I'm a bit surprised that nobody seems to have yet brought up the well- known Mexican-South Western United States legend, "The Devil in the Dance Hall."

While the tale apparently goes back to previous centuries, the best-known version involves a dance hall in the "far outskirts" of San Antonio, Texas, in 1947.

The Devil showed up for the dance, proved an excellent and accomplished dancer, but was accompanied by the smell of sulphur and brimstone. Upon leaving, Satan's legs turned to chicken legs.

The dance hall then closed for a full ten years, not reopening until the late 1950s.

For what it's worth, the dance hall is real and still exists today.
 
The Dancing Devil is like the Donkey Lady - easy to find, hard to pin down. For instance, Docia Schultz Williams in When Darkness Falls: Tales of San Antonio Ghosts and Hauntings places the events at El Camaroncito Ballroom on Old Highway 90 West around Halloween 1975, and even cites a newspaper story with eyewitness reports; yet the story is much, much older. The basic storyline is that a handsome young man comes to the dance hall - a Mexican venue in every single story with which I am familiar, though Williams claims a rumor of an appearance at the Rocking M disco in Lockhart during the 70s - and wows all the ladies, until one - who may be the 16-year-old who sneaked out or the aloof beauty who scorns most men - looks down and notices that he has chicken feet. She screams and he vanishes in a cloud that stinks of rotten eggs.

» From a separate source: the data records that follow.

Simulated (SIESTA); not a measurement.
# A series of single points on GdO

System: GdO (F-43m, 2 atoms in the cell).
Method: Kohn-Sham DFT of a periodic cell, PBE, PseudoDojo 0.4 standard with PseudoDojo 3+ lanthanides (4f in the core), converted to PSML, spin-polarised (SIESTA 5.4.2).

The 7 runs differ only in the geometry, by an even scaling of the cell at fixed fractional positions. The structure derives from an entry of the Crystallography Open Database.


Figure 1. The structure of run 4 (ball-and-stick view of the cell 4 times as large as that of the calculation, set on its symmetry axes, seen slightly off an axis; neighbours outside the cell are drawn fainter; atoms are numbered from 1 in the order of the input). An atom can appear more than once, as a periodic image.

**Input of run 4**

This is definitely a Mexican devil. Not only does he hang out at Spanish-speaking venues, but Anglo devils have cloven hooves, not chicken feet. It is notable that he doesn't always harm anyone, though he sometimes takes disobediant teen-agers with him to hell.
 
AND he has all the good music...
 
Sadly, the devil having hooves and horns was a dig at pagan gods by the 'kind and loving' people that call themselves Christians. I think a few people have mentioned something along these lines in previous posts.

They are pagan gods basically twisted by (past) christians to make the pagan faith 'evil' in their eyes. The hooves and horns come from Pan and Herne the hunter. Clearly the most evil gods imaginable as they are attributed to making you feel 'horny'. And woe betide anyone who made sex a normal and enjoyable part of human behaviour. God forbid!

Incidentally, every christian festival is nicked from ancient pagan and other faiths cos they just couldnt be arsed to think up their own. Easter, Christmas, harvest festival etc.... Idle chuffs!
 
All generalizations are false, Witchflame. Relax. 8)

I'd be interested to trace the origins of the Mexican chicken-footed devil. Chicken feet appear on Baba Yaga's hut and Mexican devils, in folklore; as a Rocky Horror Picture Show audience-participation line and on the X-man Nightcrawler (often mistaken for a devil in the comic), but otherwise are not a prominently featured meme.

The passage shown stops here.